CLIFTON, N.J. —After filing for Chapter 11 bankruptcy protection on May 1, Linens Holding Co. notified the Securities and Exchange Commission on May 13 that it would delay filing its 10-Q report for the first financial quarter. The company, parent of retailer Linens ’N Things, said it needs more time to perform an impairment analysis related to assets.
Linens Holding Co. did announce total net sales of $566.9 million for the quarter, a 0.8% decrease over the same period in 2007, with comparable-store sales down 5.7%. Linens ’N Things opened seven stores and closed three in the first quarter, with total store square footage increasing 2.9% to 19.5 million.
When it announced its bankruptcy filing, Linens Holding also stated that Robert DiNicola would leave the post of president and ceo and would assume the position of executive chairman. DiNicola said the current soft economy had pushed Linens into bankruptcy, remarking, “The significant deterioration in the mortgage, housing and credit markets…has overwhelmed the operating and merchandising improvements that we have made over the past two years.”
Michael Gries replaces DiNicola as ceo with the additional title of chief restructuring officer. Gries is a principle of Conway, Del Genio, Gries & Co., which Linens previously engaged as a restructuring consultant. Additionally, David Coder, formerly the evp of store operations, was promoted to president and coo.
Linens Holding Co. received $700 million in debtor-in-possession financing from GE Capital. The company will shutter 120 underperforming stores, located mostly in markets that have been heavily impacted by mortgage and related economic problems, including California, Florida and Michigan.
Currently, plans about renovating the operation haven’t gone farther than the 120 store closures, at least none that have been revealed. Linens spokesman Rich Tauberman said, “It’s still in the early days; in the coming months we’ll be putting together the plans, but the initial step was to close 120 stores.”
Analyst Tiffany Co of Fitch Ratings said the number may not represent enough underperforming stores operated by Linen ’N Things. This will be the second chance Apollo Management has had to close stores, she noted, the first being the original buyout of the chain. It should consider closing any that threaten to weigh on the chain further.
“I think a third of the stores are underperforming,” Co said. “Now they have the protection to revamp and get company and operation models going. Get rid of that bottom third. It seems like Apollo is hesitant about closing doors, but they may need that to get the operation turned around.”
Co said given margin pressures in the domestics business, Linens ’N Things’ failure to gain ground on Bed Bath & Beyond—despite imitating them on housewares, particularly, and home department improvements at middle-market broadliners—will mean the retailer will have a difficult time after any Chapter 11 emergence, even beyond the challenges arising from a general decline in the home furnishings business and the general economy.

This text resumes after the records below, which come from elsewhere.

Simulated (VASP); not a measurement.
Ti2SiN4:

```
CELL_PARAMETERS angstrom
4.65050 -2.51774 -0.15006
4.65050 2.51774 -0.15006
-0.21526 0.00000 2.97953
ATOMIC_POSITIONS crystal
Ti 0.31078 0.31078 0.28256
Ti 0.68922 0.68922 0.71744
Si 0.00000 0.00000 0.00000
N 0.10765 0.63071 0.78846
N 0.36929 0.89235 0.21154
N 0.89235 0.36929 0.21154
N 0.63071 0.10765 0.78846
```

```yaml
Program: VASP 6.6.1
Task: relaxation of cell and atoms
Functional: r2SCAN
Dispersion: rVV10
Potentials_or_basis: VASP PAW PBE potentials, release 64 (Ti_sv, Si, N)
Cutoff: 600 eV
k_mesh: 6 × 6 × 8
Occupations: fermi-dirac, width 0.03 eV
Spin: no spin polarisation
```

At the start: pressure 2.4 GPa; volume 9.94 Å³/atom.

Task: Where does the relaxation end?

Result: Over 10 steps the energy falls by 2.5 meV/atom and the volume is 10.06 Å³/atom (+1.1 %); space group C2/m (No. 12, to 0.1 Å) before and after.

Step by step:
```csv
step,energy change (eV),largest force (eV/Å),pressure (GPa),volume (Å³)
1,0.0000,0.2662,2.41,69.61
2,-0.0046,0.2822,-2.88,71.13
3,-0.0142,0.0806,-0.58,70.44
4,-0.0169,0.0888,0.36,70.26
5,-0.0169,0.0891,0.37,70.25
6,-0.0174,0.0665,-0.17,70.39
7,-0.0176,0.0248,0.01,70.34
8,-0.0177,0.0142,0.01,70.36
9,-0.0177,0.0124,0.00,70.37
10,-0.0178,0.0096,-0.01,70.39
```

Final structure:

Without radical change in company and store-level operations, things aren’t likely to get better. “I think the future is a little uncertain unless you can help consumers find a reason to go into stores,” said Co. “The company’s downfall recently has been not enough traffic.
“They said they had an average ticket increase, but traffic just dropped,” she continued. “It’s what they’ve been doing in the past year with the Best Bet program. They try to come down in pricing so people will come in [and] stimulate traffic, but they cut margins. They have to do something to drive customers in the store.”